MQ-8 Fire Scout demonstrates expeditionary capability during Navy exercise
The Navy’s MQ-8C Fire Scout recently supported an Expeditionary Advanced Base Operations (EABO) exercise off the coast of California, demonstrating its capability to transition from ship-to-shore in a maritime environment.
The MQ-8C Fire Scout participated in the Resolute Hunter exercise June 21-July 1, flying a total of 23 hours and proving the unmanned helicopter’s expeditionary use from land and across multiple ship classes.
Resolute Hunter is a joint and coalition large force exercise focused on training personnel on battle management, command and control and intelligence, surveillance and reconnaissance.

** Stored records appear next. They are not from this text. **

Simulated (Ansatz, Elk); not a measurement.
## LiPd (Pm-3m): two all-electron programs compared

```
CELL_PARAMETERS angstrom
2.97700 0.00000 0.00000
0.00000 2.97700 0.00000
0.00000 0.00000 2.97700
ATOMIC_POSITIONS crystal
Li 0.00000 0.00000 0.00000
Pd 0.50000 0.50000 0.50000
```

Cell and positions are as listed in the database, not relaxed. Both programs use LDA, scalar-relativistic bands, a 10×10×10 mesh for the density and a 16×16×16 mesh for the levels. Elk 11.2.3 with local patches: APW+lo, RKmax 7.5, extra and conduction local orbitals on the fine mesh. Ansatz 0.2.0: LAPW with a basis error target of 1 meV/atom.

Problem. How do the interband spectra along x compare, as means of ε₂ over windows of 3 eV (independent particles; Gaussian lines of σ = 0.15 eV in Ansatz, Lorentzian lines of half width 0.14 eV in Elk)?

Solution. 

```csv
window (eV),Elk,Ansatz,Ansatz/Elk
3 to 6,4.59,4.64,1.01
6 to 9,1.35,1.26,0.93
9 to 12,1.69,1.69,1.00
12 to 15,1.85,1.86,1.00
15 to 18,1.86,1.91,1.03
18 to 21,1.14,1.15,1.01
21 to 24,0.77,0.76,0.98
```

“Fire Scout is the Navy’s only unmanned helicopter with the ability to deploy from a ship or land with ISR&T at the extended range required for future warfighting,” said Capt. Dennis Monagle, Fire Scout program manager. “The system is vital in expeditionary use for situational awareness and critical decision-making.”
During the exercise, Helicopter Sea Combat Squadron (HSC) 23 successfully launched MQ-8C Fire Scout from Point Mugu and completed a hand-off to the detachment’s Portable Mission Control Station (MCS-P) at San Clemente Island. The portable MCS-P ground control station helps Fire Scout basing in austere locations on land, helipad operations in an advanced forward location, and logistics support from ship flight decks.
With the flexible MCS-P, Fire Scout has the ability to land on another ship or an expeditionary shore site where a runway is not feasible.
Fire Scout is currently deployed aboard USS Jackson (LCS-6) in the Indo-Pacific region. The Navy plans to continue deployments aboard LCS with future deployments planned on Constellation-class guided-missile frigates and potential operations from shore sites under the EABO concept.